Something small but meaningful happened this morning while I was walking the dog.

I ran into a woman I really enjoy speaking to. Not in a polite, surface-level way — but the kind of conversation where you feel met. She asks thoughtful questions. She listens. There’s curiosity there. I find myself genuinely animated around her, almost interrupting because I’m excited to respond.

That alone is worth noticing.

But then she did something else.

She suggested — kindly, warmly — that I meet her daughter. That she thought we might be a good match.

And what surprised me wasn’t the suggestion.

It was my response.


Saying no — and meaning it

I thanked her for the compliment and said, honestly:

“I’m really enjoying being single right now.”

As the words left my mouth, they felt grounded. Not defensive. Not performative. Just true.

I explained — gently, without needing to justify — that if someone comes into my life, I want it to add to it. And that right now, I don’t want a relationship that asks me to take on more responsibility than I already carry.

Because I already carry a lot.

I’m a father.
I look after my dog.
I’m learning how to look after myself properly.

That’s enough responsibility for now.

And for the first time, saying that didn’t feel like loss.

It felt like self-respect.


The rescuing pattern I don’t want anymore

I’ve noticed something over time.

Almost every woman I’ve encountered where dating felt possible came with a familiar internal pull: the sense that I would need to hold things together. To take care. To stabilise. To rescue, in subtle ways.

I don’t believe this is because women are inherently burdensome.

I think it’s because of a pattern I learned early on — one where love became entwined with responsibility and emotional labour. Where connection was earned through caretaking.

So now, when a dynamic hints at that familiar shape, something in me quietly steps back.

Not out of fear.

Out of clarity.

I’d rather be single than repeat a relationship where my nervous system is doing unpaid emotional work just to keep things afloat.

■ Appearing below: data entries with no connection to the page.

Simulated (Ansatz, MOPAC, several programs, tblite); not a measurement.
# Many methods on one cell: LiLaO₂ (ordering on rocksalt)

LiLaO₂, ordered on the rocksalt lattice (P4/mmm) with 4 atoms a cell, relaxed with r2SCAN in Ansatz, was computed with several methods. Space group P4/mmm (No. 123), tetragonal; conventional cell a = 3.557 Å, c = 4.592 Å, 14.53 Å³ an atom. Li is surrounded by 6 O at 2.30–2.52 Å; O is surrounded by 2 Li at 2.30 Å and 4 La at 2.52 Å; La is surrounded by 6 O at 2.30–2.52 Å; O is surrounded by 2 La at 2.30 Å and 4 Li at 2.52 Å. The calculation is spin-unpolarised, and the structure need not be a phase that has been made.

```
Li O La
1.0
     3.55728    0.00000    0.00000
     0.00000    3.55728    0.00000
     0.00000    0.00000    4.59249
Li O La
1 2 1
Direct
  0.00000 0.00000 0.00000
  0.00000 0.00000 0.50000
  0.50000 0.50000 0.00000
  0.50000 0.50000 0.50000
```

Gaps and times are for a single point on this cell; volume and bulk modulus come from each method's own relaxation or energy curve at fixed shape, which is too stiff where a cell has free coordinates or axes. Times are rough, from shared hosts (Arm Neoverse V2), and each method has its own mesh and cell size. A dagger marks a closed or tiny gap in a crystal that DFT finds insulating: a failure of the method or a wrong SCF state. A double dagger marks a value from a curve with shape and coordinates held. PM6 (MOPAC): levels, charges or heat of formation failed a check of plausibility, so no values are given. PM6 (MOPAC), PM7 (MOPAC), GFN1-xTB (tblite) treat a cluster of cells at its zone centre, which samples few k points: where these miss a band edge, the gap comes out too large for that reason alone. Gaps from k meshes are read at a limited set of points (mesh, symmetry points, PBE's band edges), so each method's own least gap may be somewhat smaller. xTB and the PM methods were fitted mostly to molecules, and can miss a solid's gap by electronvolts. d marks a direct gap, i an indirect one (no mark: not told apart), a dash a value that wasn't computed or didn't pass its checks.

What I actually want (and what I don’t)

This feels important to name clearly.

I don’t want:

  • to rescue
  • to manage someone else’s life
  • to feel responsible for another adult’s stability

What I do want — if someone enters my life — is this:

Someone with their own life.
Their own supports.
Their own sense of responsibility.

Someone who can meet me, not lean on me.

So that we can share — not merge, not collapse into old roles — but genuinely choose each other.

Until that exists, being single isn’t a consolation prize.

It’s the healthier option.


The sacrifice people don’t talk about

There’s a quiet truth about relationships that often gets overlooked.

Choosing one person means closing the door to every other possibility.

That’s a real sacrifice.

And unless the relationship is nourishing, reciprocal, and growth-supportive, that sacrifice doesn’t feel worth making anymore.

This isn’t cynicism.

It’s discernment.

And I don’t think I’ve ever had access to that before.


A level of self-respect I had to grow into

What struck me most about this moment wasn’t the boundary itself.

It was how naturally it came.

I didn’t rehearse it.
I didn’t brace myself.
I didn’t feel guilt afterwards.

I simply spoke from where I am now.

I suspect many securely attached people grow up with this kind of self-respect as a baseline — because they were met consistently, early on.

I didn’t have that.

I’ve had to arrive here the long way round.

But I’m here now.

And that feels quietly significant.


Enjoying the life I actually have

There was something else underneath the words I spoke this morning.

A genuine enjoyment of my life as it is.

Getting to know myself.
Moving at my own pace.
Not organising my energy around someone else’s needs.

There’s spaciousness here.

And for now, I don’t want to give that up.

Not because I’m closed to love.

But because I’m finally learning how to love my own life first.

And if someone joins me one day, I want it to be because it truly makes things better — not because I was afraid to stand alone.

For now, being single feels like an honest choice.

And that, for me, feels new.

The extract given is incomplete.